How To Bet Exotics At the Dog Track

Do you bet trifectas? Superfectas? Pick-fours, pick-sixes and twin trifectas? How often do you bet them and how often have you hit one? Do you think you’re ahead or behind on betting exotics?

It’s good handicapping practice to keep track of how much you win and lose. It’s even more important to write down WHAT you win and lose on. If you’re not keeping track of which bets you make and how they pay off – or don’t pay off – you’re missing a big part of what it takes to be a successful handicapper.

It’s really easy to get sidetracked by these super exotic bets that have payoffs in the thousands. I’m not saying you should never play them, but it’s easy to overextend yourself if you’re not careful, when you start betting on exotics that have much higher odds of coming in.

There’s a reason twin tri’s pay so much more than regular trifectas. It’s much harder to handicap two trifectas than it is to pick three dogs who will win, place and show in one race. It’s also much more expensive to bet wheels, keys and boxes in exotics, but almost impossible to win with straight bets.

Sometimes, people who don’t intend to bet anything but quinielas or trifectas find themselves thinking that they might as well take a chance on a riskier exotic bet like the twin tri or double quiniela or pick-six. After all, if they win, it’ll pay for all their losses for that program and several other future programs too.
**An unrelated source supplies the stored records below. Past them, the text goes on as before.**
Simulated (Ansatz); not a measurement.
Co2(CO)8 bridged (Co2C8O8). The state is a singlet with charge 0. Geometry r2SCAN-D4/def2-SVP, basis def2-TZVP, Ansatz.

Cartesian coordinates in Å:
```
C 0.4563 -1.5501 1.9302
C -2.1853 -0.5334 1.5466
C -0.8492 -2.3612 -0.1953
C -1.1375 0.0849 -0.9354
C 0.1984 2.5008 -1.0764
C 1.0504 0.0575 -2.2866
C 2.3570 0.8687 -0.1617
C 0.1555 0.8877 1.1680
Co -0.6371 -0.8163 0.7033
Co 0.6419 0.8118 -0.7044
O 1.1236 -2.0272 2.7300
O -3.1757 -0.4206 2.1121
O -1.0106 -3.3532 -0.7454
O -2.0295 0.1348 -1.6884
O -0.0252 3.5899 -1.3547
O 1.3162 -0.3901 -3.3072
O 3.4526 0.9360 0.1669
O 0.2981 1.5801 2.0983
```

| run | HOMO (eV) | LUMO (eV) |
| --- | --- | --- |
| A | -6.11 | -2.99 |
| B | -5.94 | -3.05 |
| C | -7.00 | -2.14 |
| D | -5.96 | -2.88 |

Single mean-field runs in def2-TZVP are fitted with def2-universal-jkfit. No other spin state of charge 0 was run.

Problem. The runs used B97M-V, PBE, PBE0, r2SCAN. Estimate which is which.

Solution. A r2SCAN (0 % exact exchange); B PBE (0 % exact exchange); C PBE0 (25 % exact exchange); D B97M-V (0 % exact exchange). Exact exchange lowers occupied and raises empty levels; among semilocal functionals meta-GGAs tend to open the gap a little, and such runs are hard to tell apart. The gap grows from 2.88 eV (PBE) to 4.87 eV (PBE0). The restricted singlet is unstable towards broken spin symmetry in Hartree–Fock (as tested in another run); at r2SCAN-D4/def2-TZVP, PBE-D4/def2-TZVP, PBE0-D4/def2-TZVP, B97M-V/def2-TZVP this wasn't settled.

Unfortunately, after the race, the bettor realizes that it will also ADD to their losses when they don’t hit that high risk exotic bet. If you’re already down, betting on the hardest to hit exotics will quickly drain the rest of your bank account until you’re a lot farther down than you were.

And if you’re ahead, hard to hit exotics can change that in a flash with just a few bets. They’re just not a good idea, unless you’re way ahead, can control yourself enough so that you don’t bet more than you can afford to, and have a very good bet that doesn’t need wheeling, keying or boxing.